One of the most common habits of internet discourse is to leap into attacking someone, something, or an idea without taking the time to understand that person, thing, or idea.
On the internet, all that you can see is some text and some attribution to an avatar. That avatar may or may not be related to a human being. The moderating factors that, in ordinary human communication, encourage people to be polite and considerate, don’t exist in the digital ocean of strangers emitting signals to one another’s computers.
When you take the time to engage fully with a book or some other text, it helps to show other people that you have actually read that text if you want to persuade others of your point of view.
Just because you see your opponents hurling attacks at you without having any idea about what you are and what you believe does not mean that it’s a good strategy to turn around at them. Attacking someone that you don’t understand is a bad idea, because it gives you no sense of their capabilities, position, allies, and mindset. Before you attack something, it’s wise to strive to understand them better than they probably understand themselves. Criticizing something that you can’t demonstrate intimate understanding of is a sign of immaturity.
The most common internet-attack style that I see is that the critic will take something, either specific or general, and then intuit a generalization about an entire group of people that they then declare as conclusive.
This isn’t a sensible argumentative style, because it can be refuted with specific counter-examples that disprove the declared rule, and because the arguer usually doesn’t spend much time surveying the territory that they’re attacking, the counter-examples are typically easy to find.
When arguing, to build a case that can’t be refuted effectively, you have to make the case specifically, confine your case to the specific evidence that you can substantiate, and prove your argument on those limited grounds. The ambition to make a larger case than your evidence can support is tempting, but will lead you onto unstable ground.

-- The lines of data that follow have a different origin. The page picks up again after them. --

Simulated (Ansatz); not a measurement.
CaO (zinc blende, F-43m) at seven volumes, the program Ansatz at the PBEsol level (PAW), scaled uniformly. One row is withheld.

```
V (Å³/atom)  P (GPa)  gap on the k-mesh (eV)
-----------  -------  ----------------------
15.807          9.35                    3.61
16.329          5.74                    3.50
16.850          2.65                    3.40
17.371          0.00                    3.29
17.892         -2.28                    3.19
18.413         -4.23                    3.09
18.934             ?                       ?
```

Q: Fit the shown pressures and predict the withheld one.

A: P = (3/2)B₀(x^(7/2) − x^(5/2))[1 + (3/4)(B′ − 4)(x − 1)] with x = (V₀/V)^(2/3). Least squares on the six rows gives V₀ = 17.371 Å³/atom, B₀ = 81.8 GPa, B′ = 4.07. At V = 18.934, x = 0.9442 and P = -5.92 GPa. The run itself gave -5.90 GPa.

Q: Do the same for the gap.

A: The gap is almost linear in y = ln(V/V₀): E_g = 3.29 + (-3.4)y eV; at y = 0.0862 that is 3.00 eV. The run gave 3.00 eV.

Mouthing big, world-encompassing ideas can draw crowds to you to adore your fine words, but your opponents can just as easily raise mobs to tear the meat from your bones using the same methods that you have countenanced with your lazy, self-serving behavior.
From the weight of multiple cases of that nature, you can make a more convincing general argument about a larger group of people.
The former argument can be composed in 10 minutes and can be dismissed in 20 seconds by a capable defense. The latter can takeĀ a lifetime to construct, and can devastate its target.